This means that teams easily can retain rights to all of these restricted free agents via the application of one of the various RFA tenders. The Chargers, for example, have tendered four restricted free agents at the highest possible level. In any other year, they would have been able to limit only one of the four via the franchise or transition tag, and the Chargers would have been forced to either re-sign the other three — or let them leave via free agency.
Merriman recently said that he is “speechless” regarding his predicament, but he shouldn’t be. Long before he made it to the NFL, the rule pushing minimum eligibility for unrestricted free agency from four years to six in an uncapped year was on the books. He should not be surprised, and if he’s upset the anger should be directed at the union for allowing these team-friendly provisions to apply even when the owners were the ones who decided to terminate the labor agreement two years early.

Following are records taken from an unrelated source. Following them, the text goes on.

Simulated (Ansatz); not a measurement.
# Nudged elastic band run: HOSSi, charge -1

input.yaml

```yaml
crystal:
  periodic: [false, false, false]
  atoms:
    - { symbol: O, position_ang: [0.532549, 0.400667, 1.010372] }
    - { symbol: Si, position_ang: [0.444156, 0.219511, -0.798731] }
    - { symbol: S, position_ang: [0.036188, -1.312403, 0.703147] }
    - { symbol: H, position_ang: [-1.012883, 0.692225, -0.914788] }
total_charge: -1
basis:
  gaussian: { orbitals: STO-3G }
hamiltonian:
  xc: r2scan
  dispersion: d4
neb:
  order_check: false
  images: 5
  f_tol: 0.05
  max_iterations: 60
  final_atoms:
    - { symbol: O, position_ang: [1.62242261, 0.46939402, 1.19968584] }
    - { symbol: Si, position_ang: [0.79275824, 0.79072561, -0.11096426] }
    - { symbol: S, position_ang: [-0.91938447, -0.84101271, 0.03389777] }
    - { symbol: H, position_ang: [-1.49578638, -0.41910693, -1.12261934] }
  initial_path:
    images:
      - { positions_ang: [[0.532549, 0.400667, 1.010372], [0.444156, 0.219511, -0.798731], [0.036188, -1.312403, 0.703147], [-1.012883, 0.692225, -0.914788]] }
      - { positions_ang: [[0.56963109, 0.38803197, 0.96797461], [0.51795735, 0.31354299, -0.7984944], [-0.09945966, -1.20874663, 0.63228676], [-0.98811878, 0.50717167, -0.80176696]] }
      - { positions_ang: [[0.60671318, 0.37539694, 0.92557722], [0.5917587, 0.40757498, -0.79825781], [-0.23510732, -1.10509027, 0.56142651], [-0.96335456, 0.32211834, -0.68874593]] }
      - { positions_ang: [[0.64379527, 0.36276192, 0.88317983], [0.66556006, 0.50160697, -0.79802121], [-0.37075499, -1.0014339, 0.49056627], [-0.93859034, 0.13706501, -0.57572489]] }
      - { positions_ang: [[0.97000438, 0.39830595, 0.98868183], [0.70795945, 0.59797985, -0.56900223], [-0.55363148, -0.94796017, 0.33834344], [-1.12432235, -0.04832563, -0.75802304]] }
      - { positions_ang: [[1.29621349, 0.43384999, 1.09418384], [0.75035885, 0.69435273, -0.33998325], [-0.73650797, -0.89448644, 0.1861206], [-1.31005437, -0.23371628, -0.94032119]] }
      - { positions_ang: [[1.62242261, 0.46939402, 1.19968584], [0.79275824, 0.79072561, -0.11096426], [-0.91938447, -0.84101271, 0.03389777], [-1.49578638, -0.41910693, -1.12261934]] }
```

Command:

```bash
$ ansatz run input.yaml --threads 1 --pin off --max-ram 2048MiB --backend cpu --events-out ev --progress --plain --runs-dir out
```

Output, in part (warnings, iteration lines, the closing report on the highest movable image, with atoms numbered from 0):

Q. Will restricted free agents hold out?
Multiple reports have emerged recently regarding the possibility that restricted free agents who would have been unrestricted free agents will refuse to sign their one-year tender offers and skip all offseason activities and, possibly, training camp and the preseason.
For each such player, the key date is June 15. At that time, teams can reduce the tender offer (if it hasn’t been accepted) to 110 percent of the player’s 2009 salary. For some restricted free agents, the difference will be significant. For others, the difference will be small, allowing them to boycott all of the activities before the start of the season without losing any salary and without being subject to a fine.
Though the teams may rescind the tender offers at any time, doing so would make them unrestricted free agents.
Q. Will players under contract hold out?
Though players who have signed a contract covering 2010 are subject to fines for skipping mandatory offseason minicamps and training camp practices, it’s possible that players will decide to voice their overall discontent regarding the current situation by opting not to show up for optional offseason workouts.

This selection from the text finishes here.